For all its faults — and there were many — perhaps the most annoying thing about the final seasons of Game of Thrones was the sudden ability for characters to seemingly teleport across Westeros. While early seasons sometimes devoted multiple episodes to the journey from one location to another, those distances collapsed into nothing by Seasons 7 and 8. Sure, Dany had her dragons, but that didn’t explain why everyone else was traveling many miles in the time it took to say “Valar morghulis.”
Angry fans called it “Fast Travel,” borrowing a term from video games. Now, HBO’s prequel series House of the Dragon seems to be introducing a different type of Fast Travel that could be just as frustrating if it doesn’t stop soon.
House of the Dragon’s biggest flaw
Game of Thrones may have used Fast Travel to move its characters across the map at lightning speed, but House of the Dragon seems to be doing the same thing with the passage of time. We’re currently three episodes into Season 1, and each episode begins with a significant time jump:
Episode 1 opened with one Targaryen king deliberating over who should be his heir and then jumped many years forward to show that chosen king face a similar dilemma.
Episode 2 skipped forward another six months (essentially to give King Viserys enough time to grieve his wife before choosing a new one).
And Episode 3 skips another two years to quickly establish the king’s new infant son (with another child on the way).
While each episode of House of the Dragon so far easily stands on its own as an excellent piece of television, it can be difficult to hold them all together when so much time passes between each entry. Worse, it’s hard to establish character growth when so much of it seemingly happens offscreen in between various time jumps.
The end result is that watching House of the Dragon feels like whiplash as we careen through Westerosi history with no end in sight. But of course, there is an end in sight. Or at least, there’s a clear exit in our near future.

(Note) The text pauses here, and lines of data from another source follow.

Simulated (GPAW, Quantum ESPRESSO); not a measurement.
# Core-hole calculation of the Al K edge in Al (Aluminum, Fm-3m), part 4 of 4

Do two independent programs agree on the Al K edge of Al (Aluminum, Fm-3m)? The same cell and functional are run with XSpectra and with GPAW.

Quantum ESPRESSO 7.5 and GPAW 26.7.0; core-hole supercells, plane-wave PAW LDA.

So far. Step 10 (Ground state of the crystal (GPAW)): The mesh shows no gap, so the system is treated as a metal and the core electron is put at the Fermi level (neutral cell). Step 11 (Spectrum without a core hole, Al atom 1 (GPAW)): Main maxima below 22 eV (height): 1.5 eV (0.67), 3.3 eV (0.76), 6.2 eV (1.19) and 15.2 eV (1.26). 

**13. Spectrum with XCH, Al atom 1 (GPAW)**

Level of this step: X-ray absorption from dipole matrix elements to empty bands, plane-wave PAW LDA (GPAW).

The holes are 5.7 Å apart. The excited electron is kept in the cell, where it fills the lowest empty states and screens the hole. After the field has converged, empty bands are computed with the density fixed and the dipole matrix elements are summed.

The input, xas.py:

House of the Dragon can avoid Game of Thrones’ mistake
The biggest difference between HotD and GoT is that everyone knows how House of the Dragon will end. So while the series seems to be racing along right now, we have to assume that eventually it will slow down and focus on the main story. (If that’s the case, everything we’ve seen so far is basically a prelude to the actual show.)
One obvious Fast Travel exit would be Episode 6, which we know will feature a massive 10-year time jump that swaps some of the cast (including the young actors playing Princess Rhaenyra Targaryen and Queen Alicent) for older counterparts. This feels like an obvious spot for House of the Dragon to slow things down and really focus on character development.
The alternative is that House of the Dragon doesn’t slow down at all. We could get to Episode 7 and see the series jump forward another few years. And then a few more in Episode 8. Hopefully, that’s not the case, but it’s hard to argue with a clear pattern like the one we’ve seen so far.
And while it’s comforting to know that House of the Dragon does in fact have a clear ending in mind, as Game of Thrones’ early seasons proved, the most important part of an adventure isn’t the destination, it’s the journey. Take that away, and what’s left?
House of the Dragon airs Sundays at 9 p.m. on HBO and HBO Max.